A few months ago I built a small AI tool to solve a personal problem.
I was planning a trip and realized the hardest part wasn’t choosing the destination.
It was structuring the total cost realistically.
Flights were everywhere.
Hotels varied massively by area.
Transport decisions changed the budget completely.
So I built a small decision engine that estimates total trip cost and breaks it down by category.
No booking.
No inspiration.
Just clarity.
I recently got my first real feedback from a user:
“Budgeting was the most stressful part. Showing real example trips would increase trust.”
That changed how I see the product.
The problem might not be estimation accuracy.
It might be trust.
So now I’m adding:
– Real example trips
– Downloadable structured PDFs
– Clear breakdown visuals
For those building SaaS:
When validating early-stage products,
how do you increase trust in AI-generated estimates?
Would love feedback from founders here.
(If anyone wants to test it, happy to share privately.)
In my experience, trust increases when users can see the logic behind the numbers.
Clear assumptions, ranges instead of single numbers, and real example cases go a long way.
Accuracy matters — but explainability matters more early on.
Sounds like you’re moving in the right direction. Good luck — would be interesting to see how it evolves.
The trust insight is really sharp. I build finance tools for small businesses and ran into the exact same thing — users didn't question whether the categorization was wrong, they questioned whether they could trust it enough to hand to their CPA.
Two things that moved the needle for us: (1) showing the reasoning behind estimates, not just the number, and (2) letting users override/correct the output easily. The moment people feel like they can adjust your AI's answer, they paradoxically trust it more — because they feel in control.
The real example trips idea is smart. In finance tools the equivalent is "here's a sample categorized bank statement" so users can see the output format before committing. Reduces the leap of faith significantly.

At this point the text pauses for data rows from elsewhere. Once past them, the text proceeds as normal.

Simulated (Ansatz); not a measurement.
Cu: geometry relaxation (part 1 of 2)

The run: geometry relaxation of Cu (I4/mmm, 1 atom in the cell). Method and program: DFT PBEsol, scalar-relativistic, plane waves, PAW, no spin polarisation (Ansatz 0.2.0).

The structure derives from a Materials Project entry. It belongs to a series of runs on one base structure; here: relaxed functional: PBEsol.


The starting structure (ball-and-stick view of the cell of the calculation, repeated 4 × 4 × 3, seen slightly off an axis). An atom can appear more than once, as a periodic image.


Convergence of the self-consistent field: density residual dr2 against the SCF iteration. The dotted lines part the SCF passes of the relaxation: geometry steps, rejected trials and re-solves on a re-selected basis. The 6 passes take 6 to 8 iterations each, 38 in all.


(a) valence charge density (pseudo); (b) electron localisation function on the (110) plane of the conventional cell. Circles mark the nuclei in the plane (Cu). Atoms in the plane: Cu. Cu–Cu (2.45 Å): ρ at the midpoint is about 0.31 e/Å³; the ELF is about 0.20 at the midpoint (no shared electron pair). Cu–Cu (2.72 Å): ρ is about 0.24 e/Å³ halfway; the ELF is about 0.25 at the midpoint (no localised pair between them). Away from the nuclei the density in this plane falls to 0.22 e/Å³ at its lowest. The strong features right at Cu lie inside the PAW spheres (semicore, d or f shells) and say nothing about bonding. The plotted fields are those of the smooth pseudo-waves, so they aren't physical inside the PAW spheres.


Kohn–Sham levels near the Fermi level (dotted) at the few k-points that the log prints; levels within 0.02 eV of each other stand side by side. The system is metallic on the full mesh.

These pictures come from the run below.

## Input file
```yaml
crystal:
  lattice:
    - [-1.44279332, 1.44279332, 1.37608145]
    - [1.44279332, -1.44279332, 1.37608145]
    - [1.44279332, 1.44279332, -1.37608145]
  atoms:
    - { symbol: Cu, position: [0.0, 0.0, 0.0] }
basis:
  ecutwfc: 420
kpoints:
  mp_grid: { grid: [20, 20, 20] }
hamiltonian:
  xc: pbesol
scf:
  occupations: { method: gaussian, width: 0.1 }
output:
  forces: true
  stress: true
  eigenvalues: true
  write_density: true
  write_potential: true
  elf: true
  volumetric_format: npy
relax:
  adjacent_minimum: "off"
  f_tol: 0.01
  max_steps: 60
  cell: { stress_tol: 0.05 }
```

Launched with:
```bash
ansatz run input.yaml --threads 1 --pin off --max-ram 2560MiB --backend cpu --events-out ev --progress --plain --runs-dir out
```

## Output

This is incredibly helpful — thank you.
The “reasoning visibility” point really resonates. Right now I focus heavily on generating structured totals, but I haven’t fully exposed the assumptions behind each estimate.
I can see how showing:
– price ranges used
– travel style assumptions
– seasonal adjustments
could dramatically increase trust.
And your point about overrides is powerful. It makes sense that control increases trust rather than reducing it.
Out of curiosity — when you introduced overrides in your finance tool, did it increase engagement immediately or did it mainly reduce churn?
Really appreciate the parallel to CPA handoff. That framing helps a lot.